I know your not supposed to double canning recipes but I couldn't find a reason why. My husband loves Annie's salsa and will go through one batch in a week this the reason why I want to double the recipe. Is it safe?
Your not suppose to double the recipes? UH OH!! I just started canning last year and have double every recipe I have made!!
Some recipes will adapt to doubling much better than others but yeah it is something you should only do with great care and experience helps.
Jellies and jams often will not set if doubled as the cooking time would have to be adjusted and,in some cases, the amount of pectin or sugar used needs to be increased as well. Scorched jam is common when doubling.
Pickling recipes can usually be adjusted as long as you measure very carefully and aren't making changes in the recipe's ingredients. The ratio of vinegar to water in the recipe determines how flexible the recipe is.
But low acid recipes (like salsa) is a different ballgame. They can easily turn unsafe if the doubling isn't done very carefully. The density and pH issues are carefully balanced in the recipe so even the simplest mistake in amount of ingredients can throw off one or the other resulting in an unsafe product. Many past discussions here about mistakes made that rendered the whole batch unsafe for shelf storage.
Then there are the quality issues. Doubled recipes can easily end up with disproportionate amounts of one ingredient or another in a jar. Too many onions and not enough peppers in this one, too many solids and not enough liquid in another, etc. Scorching and burning becomes more common in double recipes so flavor is changed.
So the ideal is one batch at a time, especially when working with a new recipe. But if you double it, don't rush, don't get distracted, double check all weights and measurements, triple check the recipe while in progress so nothing is left out (the most common mistake) or that one ingredient gets doubled but another one doesn't etc.
The chemistry goes weird, because it's not strictly linear, and the cooking times need to be increased because of larger volumes, and pan size .... it's confusing.
Instead of doubling the recipe, you can do all the slicing and dicing and measuring for two batches, then cook them up and process them as two batches in two pans. Put them in the jars and process.
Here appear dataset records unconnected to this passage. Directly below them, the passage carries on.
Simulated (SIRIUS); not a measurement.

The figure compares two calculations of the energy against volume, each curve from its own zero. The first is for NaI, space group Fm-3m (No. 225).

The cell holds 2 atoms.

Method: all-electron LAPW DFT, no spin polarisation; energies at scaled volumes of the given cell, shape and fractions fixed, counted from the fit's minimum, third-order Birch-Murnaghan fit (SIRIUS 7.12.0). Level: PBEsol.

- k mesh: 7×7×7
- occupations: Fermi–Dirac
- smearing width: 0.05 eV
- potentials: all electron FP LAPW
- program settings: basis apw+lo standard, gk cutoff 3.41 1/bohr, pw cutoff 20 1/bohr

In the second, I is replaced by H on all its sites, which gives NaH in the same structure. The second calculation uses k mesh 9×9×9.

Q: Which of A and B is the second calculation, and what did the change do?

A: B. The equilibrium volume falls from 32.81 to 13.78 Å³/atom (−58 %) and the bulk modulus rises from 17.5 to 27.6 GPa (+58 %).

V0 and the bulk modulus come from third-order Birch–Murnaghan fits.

NOTE: If he's doing a batch a week, don't bother canning it. Just make a batch and stick it in the frig for the week. Or make two batches, process one and HIDE IT for winter.
Thanks Dave and lazygardens, lol on hiding a batch for the winter. I have a feeling I'll be canning lots of salsa once my tomatoes come in :)
If you go through a batch per week couldn't you just keep it in the frig instead of canning it?
just curious since I keep homemade salsa in the frig for up to 7 days, with extra lemon or lime juice.
You should send Annie a message, as she cans a ton of this herself. You can generally find Annie on the Cooking Forum, just click on her name and send the message.
I could keep it in the fridge but I always worry that he may not go through it all in a week. He goes through food trends where he eats the same thing for a month as a snack and then will switch to something else, lol so I err on the side of caution and can it. Doesn't the too much time or energy in the steam canner.
Steam canners are not tested or approved. At the least, the processing time has to be extended for an unknown period of time.
It's one thing to use them for acid foods but not for low-acid foods like salsa.
Really? I had no idea. That sucks.
What's the processing time and pounds for pressure canning Annie's salsa? I do have a pressure canner that my dad got me for my b day. Just haven't used it yet. I was so happy when I got the steam canner that I gave my bwb away. :(
I am far from an expert but I don't think Annie's Salsa was approved for pressure canning. I mean, I have seen PC instructions for it but I've also read that those weren't tested for safety. I'm sure someone will correct me if I'm wrong.
If you've got a large stockpot with a lid that your PC rack fits into then you've got yourself a boiling water bath. The BWB time for Annie's Salsa is 15 minutes. (Or I think you can use your PC as a BWB, just don't lock down the lid.)
P.S. They are researching steam canning but for now it's not officially recommended. But they also say that if you do steam can against recommendations (because they know people will) you should only can high-acid foods, excluding tomato products.
Here is a link that might be useful: Canning Controversy: What About Steam Canners?
This post was edited by theforgottenone1013 on Mon, Jun 23, 14 at 12:27
Yeah Annie's Salsa was initially written and approved for pressure canning but then the PC instructions were withdrawn due to insufficient testing.
You can still do it, PC it, it's your choice. But the texture will be affected. Time and pressure also your choice. I'd guess 20 mins @ 10 lbs. like spaghetti sauce.
But you cannot can it in quarts. That was a definite no.
PS If you have been using steam canning for low acid foods then please be aware of the potential risks. Per the guidelines, your foods would be considered under-processed.
I have been steam canning Annie's salsa since last season without incident. Going forward though I would rather be safe than sorry. In what way would pc alter consistency?
Pressure makes anything softer, more mushy. Much more of a "cooked" texture. How much effect all depends on the food. Since salsa is pretty mushy to begin with it would just make the larger particles softer. But it would be safer than steam canning so if those are your only 2 choices for some reason, go for the PC.
Or as Rodney said, BWB in your PC assuming it is deep enough. Many of us do. You just don't lock down the lid and you cover the jars with water completely rather than just the 3" you'd use if pressure canning.